Summer Flash Floods

Article by Roxanna Stevenson 17 July 2017

Flash flood sweeps through Coverack in Cornwall

Residents in Coverack, Cornwall have been innundated with water as flash flooding hit the village on the Lizard Peninsula yesterday afternoon. Following sudden, heavy rainfall, it is estimated that 50 properties have been affected by the flooding. The flood event came after heavy, localised thunderstorms hit the village with many residents witnessing hailstones as big as 50p peices.

Warm, dry weather conditions can sometimes mean that flooding is far from people’s minds, however being prepared is still just as important. Flooding can happen at any time of the year and presents just as much threat in summer as it does in winter. Flooding in summer can be just as devastating with heavy rain falling after periods of long, dry weather leaving the ground hard and unable to absorb water. 
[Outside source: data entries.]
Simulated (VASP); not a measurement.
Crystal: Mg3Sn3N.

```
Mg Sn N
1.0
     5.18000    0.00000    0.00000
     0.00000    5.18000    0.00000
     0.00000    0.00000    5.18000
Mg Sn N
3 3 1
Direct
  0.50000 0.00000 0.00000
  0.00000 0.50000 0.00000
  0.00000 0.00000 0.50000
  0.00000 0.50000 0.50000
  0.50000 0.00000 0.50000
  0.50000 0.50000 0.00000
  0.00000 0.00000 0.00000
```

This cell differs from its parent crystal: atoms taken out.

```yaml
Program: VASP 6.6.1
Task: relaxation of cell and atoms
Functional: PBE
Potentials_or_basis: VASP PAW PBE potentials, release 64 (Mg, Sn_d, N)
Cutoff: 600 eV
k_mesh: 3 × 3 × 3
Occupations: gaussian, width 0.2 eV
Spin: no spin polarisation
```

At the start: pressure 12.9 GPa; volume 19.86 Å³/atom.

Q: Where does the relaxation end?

Typically, the water table tends to be lower during the summer periods, however, more frequent downpours can raise the water table. The difference between the level of the winter and summer water table is known as the "zone of intermittent saturation", meaning the water table will change in response to climatic conditions.

Summer Winter Water Table

A study by the MET office and Newcastle University found that summers would be drier overall but with more extreme downpours. With drier summers comes dry, hardened, compacted soil where water is absorbed less easily and future storms could cause flash floods.

Flash Flood

Rain in summer can also be heavy and sudden due to thunderstorms causing flash floods with potentially devastating results. The speed in which flash flooding occurs can have huge consequences due to the lack of warning and the speed and volume of water.